Twilio: How to Connect with Existing Voice Assistant

Today's post serves the purpose of explaining Twilio's recent bidirectional streaming feature, the very feature which made it possible to receive the call audio while still being able to send audio for playback asynchronously.

This was not possible before, when communication had to be unidirectional: either you could receive the voice audio but could not respond to it, or you could send audio to the call but not get anything back.

Let's get right into the tutorial. One needs to understand three things if he or she hopes to use Twilio in conjunction with her own Voice Assistant (abbreviated VA).

1. How the backend of the VA receives the user's voice and returns audio responses (HTTP or Websocket? Streaming or one-off? In which audio format?)

2. How to serve calls using a node.js server (How can a phone call to a twilio number perform a request to a Node server?)

3. How to open and use a bidirectional communication channel between node.js code and the actual phone call (Through which protocol?)

We will tackle these questions one at a time. But first, let's see the prerequisites:

* Some experience with node.js HTTP servers and websockets

* A public server with an open port

* SSL keys for the domain of the server

* A Twilio account with a Twilio number, either toll-free or house number

Now, with that said, let's move on to the tutorial!

The VA backend

Most Voice Assistants work in turns. That is, they receive a user utterance (a user phrase), they generate the answer as voice audio, they send it back to the user and then wait for the next utterance, which starts the next dialogue turn.

The user cannot speak again before getting the response from the VA. So, we mainly have two data flows, the voice data from the client to the VA (flow A) and the synthesized voice response from the VA (flow B). This turn-taking model is illustrated in the following graphic:

The next thing to know about our presupposed VA model, is that flow A is an audio stream, whereas flow B is sent as a single message. This follows from the way audio is generated: user voice audio is produced sequentially and can thus be streamed. On the other hand, the VA's response synthesized voice is generated totally, not partially - the first second is available as soon as the whole message is available.

Finally, turn taking is managed using two signals. The first one, RESTART_COMMUNICATION, is sent by the client at the beginning of the user's turn (start of flow A). The other signal is SINGLE_UTTERANCE_END. It is sent by the VA backend as soon as it recognizes the end of single phrase in the incoming audio (alternatively this can be controlled by the client as well). The SINGLE_UTTERANCE_END signal is sent to the client to prevent it from sending further audio. The process can be seen in detail in the flow diagram below:

Audio encodings, what a mess!

When I first tried to connect our team's VA to Twilio, one of the first things I checked was Twilio's audio format. I had hoped for an option for wav or mp3 encodings. Alas! The only supported format is that mysterious mulaw (or u-law or μ-law) encoding, which I learned that is aimed specifically for speech audio.

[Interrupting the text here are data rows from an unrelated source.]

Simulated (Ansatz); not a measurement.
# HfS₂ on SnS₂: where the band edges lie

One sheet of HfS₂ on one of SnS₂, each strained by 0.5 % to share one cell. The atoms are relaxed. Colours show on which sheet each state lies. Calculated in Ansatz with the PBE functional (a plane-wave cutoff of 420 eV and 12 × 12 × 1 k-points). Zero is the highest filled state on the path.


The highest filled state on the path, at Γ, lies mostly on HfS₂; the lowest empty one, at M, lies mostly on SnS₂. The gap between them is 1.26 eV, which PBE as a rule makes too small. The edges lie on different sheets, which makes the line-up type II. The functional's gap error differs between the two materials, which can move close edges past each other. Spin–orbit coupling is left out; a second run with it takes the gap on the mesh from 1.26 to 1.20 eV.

I also learned that it is not widely used outside of telephony; chances are that in your system you won't have mulaw, which means that you will have to do some audio conversion. Although this might take a significant amount of work, I will not cover this part. I will only mention that for python, you can convert

wav

mulaw

by using the

audioop

module in this code snippet.

with wave.open(wavfile, "rb") as wav:                                                                                              
    # load frames                                                                                                                  
    raw_wav= wav.readframes(wav.getnframes())                                                                                      
    # downsample                                                                                                                   
    raw_wav_8khz, st = audioop.ratecv(raw_wav,2,1,24000,8000,None)                                                                 
    # to explain the above:                                                                                                        
    #  2: sample depth in bytes                                                                                                    
    #  1: number of channels                                                                                                       
    #  24000: samplerate                                                                                                           
    #  8000: desired samplerate                                                                                                    
                                                                                                                                   
    # convert to mulaw                                                                                                             
    raw_ulaw = audioop.lin2ulaw(raw_wav_8khz,wav.getsampwidth())

Twilio node.js server

From this chapter onwards, we will be discussing the Twilio server itself.

To insert programming logic into your voice call, you have to use a node server. Below you can see the project structure of the tutorial.

This is a node project and the server is its entry point. There are some xml files with the server's TwiML resposes (don't worry if you don't know what that is) in the templates directory. Also, there is a keys folder, with the server HTTPS keys. Last, but not least, the npm dependencies are:

* httpdispatcher

* websocket

If you are experienced with node.js, you can skip to the last part of the article ("putting it all together").

Taking it one step at a time: part 1 - TwiML without Streams

Before understanding what the node server does, let's create a simple Twilio server and connect it to a Twilio number in a baby example. This baby example will later grow into our fully functional Twilio front-end for our VA!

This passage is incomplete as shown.